It sounds cliche, but I've found the yEd graph editor crucial in reading a Dostoevsky novel and keeping up with all the characters and their relations. Is yworks pretty much the only game in town when it comes to graph editing?
If you still have that graph somewhere, we'd love to see it. We're always curious (and sometimes surprised and astonished) what people create with yEd.
As far as competitors go, there are lots of other options, both in end-user applications for graph editing, as well as libraries.
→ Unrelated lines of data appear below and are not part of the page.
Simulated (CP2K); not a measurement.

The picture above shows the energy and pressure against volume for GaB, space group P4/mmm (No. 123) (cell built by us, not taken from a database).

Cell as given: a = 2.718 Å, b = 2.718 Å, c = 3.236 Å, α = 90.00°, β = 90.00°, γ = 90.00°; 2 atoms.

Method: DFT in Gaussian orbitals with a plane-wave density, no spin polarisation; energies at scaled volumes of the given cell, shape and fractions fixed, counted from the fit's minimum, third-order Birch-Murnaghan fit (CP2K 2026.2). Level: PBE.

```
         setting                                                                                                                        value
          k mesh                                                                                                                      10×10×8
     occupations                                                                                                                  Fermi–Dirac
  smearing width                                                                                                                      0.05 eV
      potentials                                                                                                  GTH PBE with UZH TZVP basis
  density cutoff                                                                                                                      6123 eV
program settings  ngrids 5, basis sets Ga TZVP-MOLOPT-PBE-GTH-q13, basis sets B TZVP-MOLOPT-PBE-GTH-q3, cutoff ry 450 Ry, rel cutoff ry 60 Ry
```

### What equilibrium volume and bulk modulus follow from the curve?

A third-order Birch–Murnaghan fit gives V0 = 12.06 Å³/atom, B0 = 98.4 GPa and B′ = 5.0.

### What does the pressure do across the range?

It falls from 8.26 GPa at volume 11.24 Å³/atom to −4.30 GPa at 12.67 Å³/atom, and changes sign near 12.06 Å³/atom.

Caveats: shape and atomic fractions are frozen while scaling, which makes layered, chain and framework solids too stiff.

For end-users it seems many stick with the first tool they really like and get used to its features, strengths, and idiosyncrasies (and from my experience there are many weirdnesses among those applications, including our own). Automatic layout may be a killer feature for our offering, though. As far as I know there is not much that can compare here (although for many people simple hierarchic or force-directed approaches may suffice and they might not need every option).
For library users it often comes down to a decision based on required features, cost, custom development effort, and target platform. I think we're well-situated for customers where cost is less of an issue, that have competent developers and require extensive customization (and support). It's not uncommon that D3 might be a better choice, depending on the requirements.
Thanks for the response! FWIW, I find nothing lacking in the application, but I'm working on an ipad and it seems a native app would be less constrained by the browser quality.
There is Gephi, which is very capable, though I've also found it frustrating to work with, particularly for graph editing. Interface glitches, unresponsive elements etc. quickly get in the way.
Development seems to have stalled somewhat, so I'm not optimistic that this has improved.
yEd is my default go-to graph drawing tool. I use it mostly for engineering diagrams. It's kind of incredible what you can make with it, and it's basically cross-platform and I use it on Windows and Mac OS. The graph layout engine is first class and it has a ton of options.
If you can get into the flow with it, and trust the layout engine (instead of foofing around with placing your own things) it's basically replaced visio for 99% of my team's diagramming.
chart recognition and OCR in general would make UGC sites, in particular wikipedia, much more powerful. wikipedia is full of uploaded charts that should be datasets.
in general chart sharing on the web is bad. If we can't have a <chart> element, maybe chart parsing is the next best thing to preserve some of the original information
I think Wikipedia has macros that allow you to create a variety of charts with just textual information. I've seen at least timelines and family trees being created that way. The benefit is that it's text-editable, and the information is still accessible. In some cases, the markup is very, very unreadable, though and might actually be tool-generated. It still maintains the benefits in theory.
For things that are trivial in SVG or even HTML, like bar or line charts, there should be little to no excuse not to use markup, agreed.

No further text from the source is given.